The Egyptian Government has launched an on-the-spot technical railway check barely 24 hours after after a deadly train crash in Alexandria, which claimed 49 passengers and injured over 130.
To prevent another deadly plane crash, the government has assigned a military engineering body to perform an on-the-spot technical railway check after the deadly train crash in the coastal city of Alexandria.
The government, in a statement by its general prosecution office on Saturday, ordered formation of a seven-member committee from the Armed Forces Engineering Authority and the consultation office of the Military Technical College to issue a report on yesterday’s train collision.
Members of the committee would further include two members from the country’s anti-corruption Administrative Control Authority.
“The committee’s mission is to examine the crash scene and technically check the soundness of the railroad and the traffic light signals and semaphores based on the standards regulated for railway operation,” the statement said.
Meanwhile, the Transportation Ministry disclosed that the two drivers of the twin trains have been held for questioning and four railway officials have been suspended over the tragedy.
Over the past 15 years, Egypt has witnessed several deadly railway crashes that signaled poor railway conditions and lack of necessary railroad maintenance.

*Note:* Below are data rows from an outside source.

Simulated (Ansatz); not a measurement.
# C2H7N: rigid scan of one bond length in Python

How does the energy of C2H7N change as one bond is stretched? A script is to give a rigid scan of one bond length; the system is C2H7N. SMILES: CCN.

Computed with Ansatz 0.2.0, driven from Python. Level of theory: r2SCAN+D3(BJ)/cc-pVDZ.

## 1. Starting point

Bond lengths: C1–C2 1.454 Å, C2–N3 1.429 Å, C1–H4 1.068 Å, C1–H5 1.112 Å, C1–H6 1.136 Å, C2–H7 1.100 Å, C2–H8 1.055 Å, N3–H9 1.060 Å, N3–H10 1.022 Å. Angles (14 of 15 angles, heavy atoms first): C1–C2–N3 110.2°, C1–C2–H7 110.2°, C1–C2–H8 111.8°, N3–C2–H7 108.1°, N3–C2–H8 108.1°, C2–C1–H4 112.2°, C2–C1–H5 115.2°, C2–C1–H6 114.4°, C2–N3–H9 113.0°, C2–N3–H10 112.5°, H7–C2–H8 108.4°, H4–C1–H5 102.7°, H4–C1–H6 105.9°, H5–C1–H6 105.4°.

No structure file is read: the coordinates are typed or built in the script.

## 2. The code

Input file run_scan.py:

The worst train accident in Egypt took place at Giza’s district of Ayyat in 2002, which killed 350 passengers when fire broke out in a train coming from Upper Egypt, forcing passengers to hopelessly jump out to survive.
Another train tragedy hit the country 10 years later, particularly in November 2012, when a train hit a school bus at a crossing barrier area in Upper Egypt’s Assiut province, killing over 50 children.
Later in early 2013, the derailment of a train in Giza carrying new police recruits left 19 people killed and over 100 wounded.